David Fellinger, DataDirect Networks, Inc., Exploring Mass Storage Concepts to Support Exascale Architectures	There are many challenges that must be faced in creating an architecture of compute clusters that can perform at multiple petaflops and beyond to exascale. One of these is certainly the design of an I/O and storage infrastructure that can maintain a balance between processing and data migration. Developing a traditional workflow including checkpoints for simulations will mean an unprecedented increment in I/O bandwidth over existing technologies and designing a storage system that can contain and deliver the product of the computation in an organized file system will be a key factor in enabling these large clusters. Potential enabling technologies will be discussed which could achieve dynamic scaling in both I/O bandwidth and data distribution. Concepts will also be presented that could allow the distribution elements to act upon the data to simplify postprocessing requirements and scientific collaboration. These technologies, if affected, would help to establish a much closer tie between computation and storage resources decreasing the latency to data assimilation and analysis.
Manisha Gajbe and Richard Vuduc, Georgia Institute of Technology and Andrew Canning, Lin-Wang Wang, John Shalf, and Harvey Wasserman, National Energy Research Scientific Computing Center (NERSC),Auto-Tuning Distributed-Memory 3-Dimensional Fast Fourier Transforms on the Cray XT4	In this work we show optimization, performance modeling and auto tuning, of 3 Dimensional Fast Fourier Transform on Cray XT4 (Franklin) system. At the core of many real-world scientific and engineering applications is the necessity for computing 3D FFT. FFT is a very commonly used numerical technique in computational physics, engineering, chemistry, geosciences, and other areas of high performance computing. The FFT has many properties useful in both engineering and scientific computing applications (example include molecular dynamics, material science, Fluid Dynamics etc.). The problem with a parallel FFT is that the computational work involved is O(NlogN) while the amount of communication is O(N). This means that for small values of N (64 x 64 x 64 3D FFTs), the communication costs rapidly overwhelmed the parallel computation savings. A distributed 3D FFT represents a considerable challenge for the communications infrastructure of a parallel machine because of the all-to-all nature of the distributed transposes required, and it stresses aspects of the machine that complement those addressed by other benchmark kernels, such as Linpack, that solves system of linear equations, Ax = b. In addition, by the examination of the key characteristics of an application kernel, an analytical performance model is formed. The performance model can be a very useful tool for predicting the performance of many scientific applications that use 3 dimensional Fast Fourier Transforms. This model can be used to explore the achievable performance on future systems with increasing computation and communication performance.

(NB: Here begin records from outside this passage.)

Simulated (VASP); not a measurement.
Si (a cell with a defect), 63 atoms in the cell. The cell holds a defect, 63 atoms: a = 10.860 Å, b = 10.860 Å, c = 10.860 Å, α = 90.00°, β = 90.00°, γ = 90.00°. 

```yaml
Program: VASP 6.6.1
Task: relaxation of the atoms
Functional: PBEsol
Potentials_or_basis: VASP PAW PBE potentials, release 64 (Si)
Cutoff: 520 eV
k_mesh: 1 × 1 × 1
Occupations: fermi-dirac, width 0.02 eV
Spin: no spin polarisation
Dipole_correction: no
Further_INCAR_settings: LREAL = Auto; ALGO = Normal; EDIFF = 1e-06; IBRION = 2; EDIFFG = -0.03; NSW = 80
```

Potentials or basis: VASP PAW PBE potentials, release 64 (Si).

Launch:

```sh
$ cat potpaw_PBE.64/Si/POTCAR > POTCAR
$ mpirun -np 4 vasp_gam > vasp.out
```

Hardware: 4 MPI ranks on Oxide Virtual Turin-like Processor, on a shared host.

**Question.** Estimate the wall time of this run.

James Glidewell, The Boeing Company (BOEING), Chair, User Support SIG	The User Support SIG welcomes attendees interested in discussion issues with regard to supporting their user community. SIG business will be conducted followed by open discussions with other attendees as well as representatives from Cray. All attendees are welcome to participate in this meeting.
Chris Gottbrath, TotalView Technologies, Debugging Scalable Applications on the XT	Debugging at large scale on the Cray XT can involve a combination of interactive and non-interactive debugging; the paper will review subset attach and provide some recommendations for interactive debugging at large scale, and will introduce the TVScript feature of TotalView which provides for non-interactive debugging. Because many users of Cray XT systems are not physically co-located with the HPC centers on which they develop and run their applications, the paper will also cover the new TotalView Remote Display Client, which allows remote scientists and computer scientists to easily create a connection over which they can use TotalView interactively. The paper will conclude with a brief update on two topics presented at the previous two CUG meetings: memory debugging on the Cray XT and Record and Replay Debugging.
Alan Gray, HPCX Consortium (HPCX), An Evaluation of UPC in the Ludwig Application	As HPC systems continue to increase in size and complexity, Unified Parallel C (UPC), a novel programming language which facilitates parallel programming via intuitive use of global data structures, potentially offers enhanced productivity over traditional message passing techniques. Modern Cray systems such as the X2 component of HECToR, the UK's National High Performance Computing Service, are among the first to fully support UPC; the XT component of HECToR will offer such support with future upgrades. This paper reports on a study to adapt Ludwig, a Lattice Boltzmann application actively used in research, to utilize UPC functionality: comparisons with the original message passing code, in terms of performance (on HECToR) and productivity in general, are presented.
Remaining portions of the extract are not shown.